A black man in some small town in Georgia goes to register to vote, and the registrar asks, “What does this part of the U.S. Constitution say in Chinese?”
The black man reads it fluently.
Then the registrar asks, “What does this part of the Constitution say in Russian?”
The black man reads it fluently.
The registrar continues her exam, “What do these little [aging] dots on this copy of the U.S. Constitution say?”
The black man replies, “Well, Ma’am, it says you white folks ain’t gonna let me register today.”
This was almost true, as in the 1950s and early 1960s, professors at Tuskegee Institute, now University, could not vote.
If the right to vote in America is sacred, it is so sacred that for the entire history of the United States, this right has been limited as to who could exercise that right.
At first, only white men with property could vote. Then grudgingly, a few other groups were permitted to vote—first poor whites, then former slaves, then women.
But before women could vote, southern states moved to prohibit blacks from voting. This occurred after the period of Southern Redemption, roughly between 1877, the end of Reconstruction and 1900, the beginning of the new century. The South, with plenty of help from the North, regained its footing and its ability to manage its affairs, which meant managing their former slaves.

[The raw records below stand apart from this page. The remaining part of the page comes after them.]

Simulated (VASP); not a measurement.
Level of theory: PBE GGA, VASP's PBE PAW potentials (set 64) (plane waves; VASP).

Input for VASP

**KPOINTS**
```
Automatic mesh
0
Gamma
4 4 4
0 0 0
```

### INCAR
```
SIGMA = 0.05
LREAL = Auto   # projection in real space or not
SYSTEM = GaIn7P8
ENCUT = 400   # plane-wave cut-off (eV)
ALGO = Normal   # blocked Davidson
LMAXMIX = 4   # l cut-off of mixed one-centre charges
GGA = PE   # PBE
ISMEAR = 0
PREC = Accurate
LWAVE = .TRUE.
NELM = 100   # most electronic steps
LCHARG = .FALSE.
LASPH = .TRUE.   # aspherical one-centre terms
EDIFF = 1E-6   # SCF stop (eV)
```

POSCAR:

Between 1890 and 1908, seven southern states–Mississippi (1890), South Carolina (1895), Louisiana (1898), North Carolina (1902), Alabama (1901), Virginia (1902), and Georgia (1908)–adopted constitutional amendments that virtually excluded blacks from having the right to vote and significantly reduced poor white participation, primarily through literacy/understanding tests and grandfather clauses.
After years of struggle and lost lives, the Voting Rights Act of 1965 restored the right to vote for African Americans. But as the old folks used to say where I grew up, “The devil is always busy in his workshop.”
The 2013 U.S. Supreme Court decision, Shelby v Holder, gutted the Voting Rights Act. With permission granted by this decision, States began to make it harder for African Americans and other minorities to vote—closing thousands of polling places in African American communities, purging voter rolls, and enacting strict voter ID laws.
But one of the means of limiting the black vote, felony disenfranchisement, strengthened in Virginia’s Constitutional Convention in 1902, persists today. This law affects African Americans disproportionately because of the criminal justice system’s racist workings throughout American history.
The criminal justice system has always prosecuted and convicted blacks excessively compared to their proportion of committing specific crimes. In the 19th century, blacks were convicted routinely of minor stealing, something they treated as a felony.
The white supremacists who pushed for laws to take away African Americans’ right to vote were openly intentional about it. At the Virginia Constitutional Convention of 1902, Delegate Carter Glass made the following statement:
“This plan [which included felony disenfranchisement laws] will eliminate the darkey as a political factor in this State in less than five years, so that in no single county…will there be the least concern felt for the complete supremacy of the white race in the affairs of government.”
Although Governor MacAuliffe tried to restore rights to all ex-felons–citizens who have paid their debt to society–the Courts blocked him and mandated that it be done individually. That is not working so well, because the Governor cannot restore rights this way to as many people as are leaving prison each year.
This antiquated racist law is still limiting the vote, especially of African Americans.
The bottom line is that Trump is just making a terrible situation much worse.
Nevertheless, we must vote as if our life depended on it because it does.